Homemade Peruvian Cheese: Quesillo, the popular fresh cheese of Andean Peru, is quick and easy to make
When the Spanish arrived in the Incan Empire in 1528, they encountered a culture with highly sophisticated trade and agrarian systems.
Roads and runners so effectively connected the 300,000-square-mile kingdom that it was possible to deliver fresh seafood from the Pacific Coast to Cusco, more than 200 miles away and 11,000 feet above sea level, in less than two days. This network spanned a varied landscape, from the arid Pacific Coast to the Amazon River Basin, laying the foundation for a diverse culinary tradition that is now one of the hottest trends in international cuisine.
Spanish conquerors introduced important European ingredients, such as onions, cilantro, and dairy products, to their Peruvian colony. The pre-Columbian Peruvian diet included meat from llamas, alpacas, and cuyes (guinea pigs), but dairy consumption was unknown until cattle were introduced. Dairy cows remain very popular with farmers and ranchers in the high Andes, where they graze in mountain valleys and produce high-quality milk that can be converted to staple products such as butter, manjar blanco (milk-based dishes), and cheese.

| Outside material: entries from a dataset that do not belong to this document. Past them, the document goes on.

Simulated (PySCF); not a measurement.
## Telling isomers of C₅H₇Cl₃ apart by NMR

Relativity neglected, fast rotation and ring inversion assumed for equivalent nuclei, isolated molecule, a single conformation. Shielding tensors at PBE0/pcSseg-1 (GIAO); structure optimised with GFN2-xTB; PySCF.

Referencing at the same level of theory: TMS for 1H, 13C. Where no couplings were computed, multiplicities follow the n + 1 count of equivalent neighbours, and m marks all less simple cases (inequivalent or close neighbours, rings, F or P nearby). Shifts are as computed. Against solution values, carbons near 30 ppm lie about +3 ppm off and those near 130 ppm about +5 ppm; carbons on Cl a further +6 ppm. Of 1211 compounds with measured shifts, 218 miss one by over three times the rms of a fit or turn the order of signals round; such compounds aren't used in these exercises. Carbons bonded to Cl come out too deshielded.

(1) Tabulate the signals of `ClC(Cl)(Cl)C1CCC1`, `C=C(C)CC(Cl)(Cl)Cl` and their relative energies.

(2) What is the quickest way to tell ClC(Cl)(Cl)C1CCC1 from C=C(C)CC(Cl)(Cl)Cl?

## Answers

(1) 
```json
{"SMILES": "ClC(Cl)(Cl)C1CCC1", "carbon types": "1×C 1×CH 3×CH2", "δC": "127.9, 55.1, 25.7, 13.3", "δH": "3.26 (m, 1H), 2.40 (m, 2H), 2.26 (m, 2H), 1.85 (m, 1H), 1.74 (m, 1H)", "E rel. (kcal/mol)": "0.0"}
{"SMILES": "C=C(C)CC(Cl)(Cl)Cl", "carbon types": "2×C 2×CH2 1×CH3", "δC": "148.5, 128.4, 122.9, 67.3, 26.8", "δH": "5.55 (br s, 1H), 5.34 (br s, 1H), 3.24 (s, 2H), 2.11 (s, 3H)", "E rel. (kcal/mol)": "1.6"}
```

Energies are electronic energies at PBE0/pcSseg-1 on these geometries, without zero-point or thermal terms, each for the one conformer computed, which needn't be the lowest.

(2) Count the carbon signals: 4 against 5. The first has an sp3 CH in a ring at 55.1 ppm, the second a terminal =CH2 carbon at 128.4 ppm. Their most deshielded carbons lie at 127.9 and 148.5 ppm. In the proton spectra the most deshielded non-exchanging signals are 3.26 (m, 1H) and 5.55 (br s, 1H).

Most Peruvian cheese production takes place on a small scale in home-based dairies where artisans convert fresh milk into a product with a longer shelf life. Cheeses vary from home to home and village to village, but one common type of cheese in the Peruvian Andes is quesillo. A fresh-style cheese, quesillo, whose name means “small cheese” in Spanish, is made by acidifying milk with lime juice and vinegar, then separating the whey and pressing the curd into small hand-formed disks or balls. In the high altitudes of the Andes, the boiling point for milk is significantly lower than at sea level, which results in a smallcurd cheese that is soft, mild, and milky with a clean finish. The cheese is rarely eaten on its own; Andean home cooks use quesillo to add flavor and texture to many popular sauces, soups, and entrées, one of which can be found here.
Heat the milk and salt in a saucepan over medium-high heat to 190°F. Stir frequently, scraping the bottom and sides of the pan to prevent the milk from scalding. Remove from the heat, and add the lime juice and white vinegar. Stir gently while the curds form, about 3 to 5 minutes.
Pour the curdled milk into a cheesecloth lined colander, and allow to cool and drain for about 15 minutes.
Gently squeeze the cheese into a ball in the cheesecloth to extract excess liquid.
Allow the quesillo to rest on a plate, refrigerated or at room temperature, for at
least 30 minutes before using. That’s it!